I found the tourists. And yes I realise I am one.
Before coming to Seoul I think I saw only 5 people who were clearly foreigners. There might have been a few Japanese or Chinese I assumed were Korean with my racist eyes.
However all that changed tonight, as tourists in Seoul are everywhere.
Of the white people I heard talking, most were French, although there was an English guy trying to chat up a Spanish girl by telling here how much he appreciated her accent.
In addition to us white people, there were also lots of arabs with women in the full mesh covered eyes burkahs, some Indians, and quite a lot of what appeared to be Phillipino girls trailing Korean families. Do they have servants in Korea like Hong Kong?
I did go up the hill in the middle of town with the tower on it, so naturally that is where tourists would be, but I also saw a lot of backpacker type places, and people wandering around the enormous shopping area.
On top of the tourist hill, I was nearly killed by a number of selfie sticks, and amusingly, one persons phone fell off the end of it, over a railing. Although I think they were able to retrieve it.
The tower on the hill may be the number one tourist area in Seoul, but its a nice place to go, and much like the airport shops, I think the stores and restaurants up there are government run or regulated, because they were very reasonably priced. You can of course take a cable car up here if you want to, I ran up because I was feeling guilty from the crap I had eaten all day.
Right now I am drinking a horrible hot drink called 'Daily nut tea'. I expected it to be sweet, but I think its all the salt washed off nuts into a sachet, with a few chunks of nuts they swept off the factory floor.
When I returned to the hotel just now, at 9pm on a Friday night carrying nut tea and coke zero, the hotel concierge asked if everything is ok, and do I need a doctor? I was puzzled, and asked why I would need a doctor. And he basically told me because its Friday night, and I appear to be home for the night at 9pm, rather than out on the town enjoying beer, therefore I must be ill.
I told him I like to go to bed early for good health and dont drink for religious reasons.
I went for a brief walk in the late afternoon in search of water and fruit.
My hotel is very well positioned in the main Myeongdong area. This is the pop up clothing market, just setting up at this time but already very busy.
No mountain today, just a hill. So I ran up it.
View at dusk. Be aware, the Seoul metropolitan area stretches further in the other directions, it is constrained here due to the mountains in the background, mountains I plan to be up soon.
According to Wikipedia, Seoul is the most populated metro area in the world after Tokyo. The numerous ways to measure these things is quite confusing though.
Panorama time! Mountains behind mountains! Time to study.
Tower. I took the same picture in 2011 I believe, however that time I was there in the morning, this time, night.

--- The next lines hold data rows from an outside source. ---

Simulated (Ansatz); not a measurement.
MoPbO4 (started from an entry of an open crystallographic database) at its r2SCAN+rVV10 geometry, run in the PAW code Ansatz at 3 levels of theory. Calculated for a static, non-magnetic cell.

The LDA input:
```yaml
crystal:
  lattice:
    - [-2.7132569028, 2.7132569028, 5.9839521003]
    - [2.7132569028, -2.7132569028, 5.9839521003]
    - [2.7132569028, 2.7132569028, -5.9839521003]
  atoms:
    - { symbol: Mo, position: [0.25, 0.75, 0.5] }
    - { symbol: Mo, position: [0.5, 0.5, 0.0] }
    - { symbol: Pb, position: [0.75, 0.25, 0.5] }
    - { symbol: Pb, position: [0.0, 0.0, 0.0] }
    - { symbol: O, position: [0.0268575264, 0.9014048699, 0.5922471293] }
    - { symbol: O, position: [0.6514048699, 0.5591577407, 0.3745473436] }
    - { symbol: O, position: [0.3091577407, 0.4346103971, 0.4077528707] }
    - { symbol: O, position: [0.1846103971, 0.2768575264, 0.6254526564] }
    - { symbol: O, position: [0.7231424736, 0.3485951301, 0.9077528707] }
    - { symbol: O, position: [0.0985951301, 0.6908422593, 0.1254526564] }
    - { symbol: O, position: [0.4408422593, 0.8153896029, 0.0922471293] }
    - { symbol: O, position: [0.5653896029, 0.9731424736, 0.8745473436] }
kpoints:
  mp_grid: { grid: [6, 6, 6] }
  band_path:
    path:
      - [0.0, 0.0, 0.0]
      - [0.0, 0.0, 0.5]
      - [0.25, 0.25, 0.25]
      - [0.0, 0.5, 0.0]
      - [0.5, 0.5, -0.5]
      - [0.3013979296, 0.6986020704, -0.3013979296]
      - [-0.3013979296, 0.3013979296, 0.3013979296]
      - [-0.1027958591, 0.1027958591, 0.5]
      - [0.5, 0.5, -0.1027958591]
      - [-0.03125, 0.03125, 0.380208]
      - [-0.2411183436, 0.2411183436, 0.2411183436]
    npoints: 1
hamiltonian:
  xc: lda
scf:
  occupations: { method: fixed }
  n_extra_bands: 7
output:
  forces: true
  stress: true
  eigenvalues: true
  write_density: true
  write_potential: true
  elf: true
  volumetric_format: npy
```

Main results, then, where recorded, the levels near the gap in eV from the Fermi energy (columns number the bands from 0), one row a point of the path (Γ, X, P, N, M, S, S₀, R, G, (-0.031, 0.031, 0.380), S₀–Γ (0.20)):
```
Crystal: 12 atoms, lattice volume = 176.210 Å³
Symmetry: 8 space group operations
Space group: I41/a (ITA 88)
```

The view the other way. I believe thats Gangnam where the tall buildings are nearer the right edge. Gangnam is quite far from the original centre of Seoul.
The skypark area provides plenty of free spots to sit and enjoy the view. Paying to go up the tower seems a silly idea to me.
Night view from the top. I think night view from half way down is better, stay tuned.
Night view from halfway down.
Now I didnt think this would work, but it appears to have come out ok. Night time panorama! ISO3200.
All my night shots are handheld no flash, but as I have discussed before my camera does something called frame stacking, where it takes a heap of pitch black 1/60 ISO100 exposures and stacks them on top of each other, aligning them as it does it, to produce a single properly exposed picture.
When I explain this to people, even camera afficionados, they dont understand, and think its HDR. It is not, ALL the frames that are stacked are grossly underexposed, and all are high shutter speed, sometimes its 3, other times its 6, the camera works out how many pitch black exposures to take.
..........however, that doesnt work in panorama mode, hence ISO3200.
Myeongdong is the centre of the global neon industry.
This is the lucky dip shop for grown ups, or Korean girls anyway. $10.
Now ladies, you might have applied face masks before, but you are doing this half assed, theres a mask for everywhere! I have one on my stomach now, I dont think its working.
At first glance you might find that to be a pizza. But its a kimchi pancake. Very good!
I added lots of chilli flakes and pepper.
Also this place prided themselves on the self serve side dishes, which were HUGE thick bits of kimchi, and even HUGER bits of daikon. The scissors sticking up are for you to cut them into manageable pieces with.
The daikon in particular was very crisp and spicy.
Last photo, thats a police line do not cross, and there were police there. But I am not sure if it was a peaceful protest or a radio competition, because there seemed to be a super star radio DJ there trying to get everyone excited.
Also theres banners with LG and South Korean Telecom as sponsors. So I have no idea.